FILE PHOTO: U.S. President Biden hosts a reception celebrating Greek Independence Day in Washington

By Trevor Hunnicutt

WASHINGTON (Reuters) - U.S. President Joe Biden will veto a Republican-backed bill to overturn police reforms in Washington, D.C., if it passes in Congress, a White House official said on Thursday.

"Congress should respect D.C.'s right to pass to pass measures that improve public safety and public trust," said the official, who was not authorized to be named.

"The president will veto this resolution if it reaches his desk."

The local law, passed by the District of Columbia council over the objections of the city's police union, is set to go into effect this May.

It includes provisions that match some police reform measures that Democrats have unsuccessfully tried to pass nationwide in Congress since the killing of George Floyd, the Black man who died under the knee of a Minneapolis officer in May 2020. Some Republicans say the Washington, D.C., law is hostile towards the police.

The official said that, "while he does not support every provision in the D.C. policing bill," Biden also does not support congressional Republicans overturning "common sense police reforms" like a "chokehold" ban, limits on the use of deadly force, releasing footage from cameras worn by officers and new officer training.

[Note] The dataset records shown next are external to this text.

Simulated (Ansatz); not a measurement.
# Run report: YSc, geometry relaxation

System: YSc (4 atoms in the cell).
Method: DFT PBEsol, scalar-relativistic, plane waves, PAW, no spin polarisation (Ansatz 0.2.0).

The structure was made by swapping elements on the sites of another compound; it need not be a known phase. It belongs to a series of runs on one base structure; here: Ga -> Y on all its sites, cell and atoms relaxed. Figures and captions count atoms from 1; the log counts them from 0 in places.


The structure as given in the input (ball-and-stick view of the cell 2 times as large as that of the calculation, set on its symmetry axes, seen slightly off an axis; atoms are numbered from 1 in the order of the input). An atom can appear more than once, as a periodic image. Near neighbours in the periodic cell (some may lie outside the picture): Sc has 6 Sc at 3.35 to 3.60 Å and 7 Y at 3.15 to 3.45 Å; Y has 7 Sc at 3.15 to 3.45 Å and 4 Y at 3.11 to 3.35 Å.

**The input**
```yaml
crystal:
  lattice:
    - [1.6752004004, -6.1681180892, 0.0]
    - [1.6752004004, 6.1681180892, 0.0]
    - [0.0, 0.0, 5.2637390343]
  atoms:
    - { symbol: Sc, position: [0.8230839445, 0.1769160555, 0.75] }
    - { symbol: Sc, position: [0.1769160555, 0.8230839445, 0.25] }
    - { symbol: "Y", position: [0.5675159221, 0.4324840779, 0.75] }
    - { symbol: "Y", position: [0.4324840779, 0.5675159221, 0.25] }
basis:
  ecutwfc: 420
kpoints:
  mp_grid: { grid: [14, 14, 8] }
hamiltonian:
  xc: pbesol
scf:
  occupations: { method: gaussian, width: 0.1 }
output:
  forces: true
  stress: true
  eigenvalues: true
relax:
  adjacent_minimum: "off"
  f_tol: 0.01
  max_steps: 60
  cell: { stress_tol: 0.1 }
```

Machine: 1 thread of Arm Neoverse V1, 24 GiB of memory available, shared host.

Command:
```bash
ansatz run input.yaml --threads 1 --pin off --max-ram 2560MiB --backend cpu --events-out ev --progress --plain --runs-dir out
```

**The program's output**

Biden took heat from within his own party for signing a Republican-led bill last week that blocked a D.C. law lowering penalties for some crimes.

At the time, the administration said that Biden stood by his view that Washington, D.C., should be a state that sets its own laws, free from interference from Congress, but that he was opposed to some of the provisions in the bill like lowering penalties for carjackings.

Congressional oversight of Washington, D.C., is written into the U.S. Constitution, and the city's 700,000 residents do not have voting representation in Congress.

Tensions often flare between Republican lawmakers and the heavily Democratic city, including over policing, criminal code and voting reforms just this year.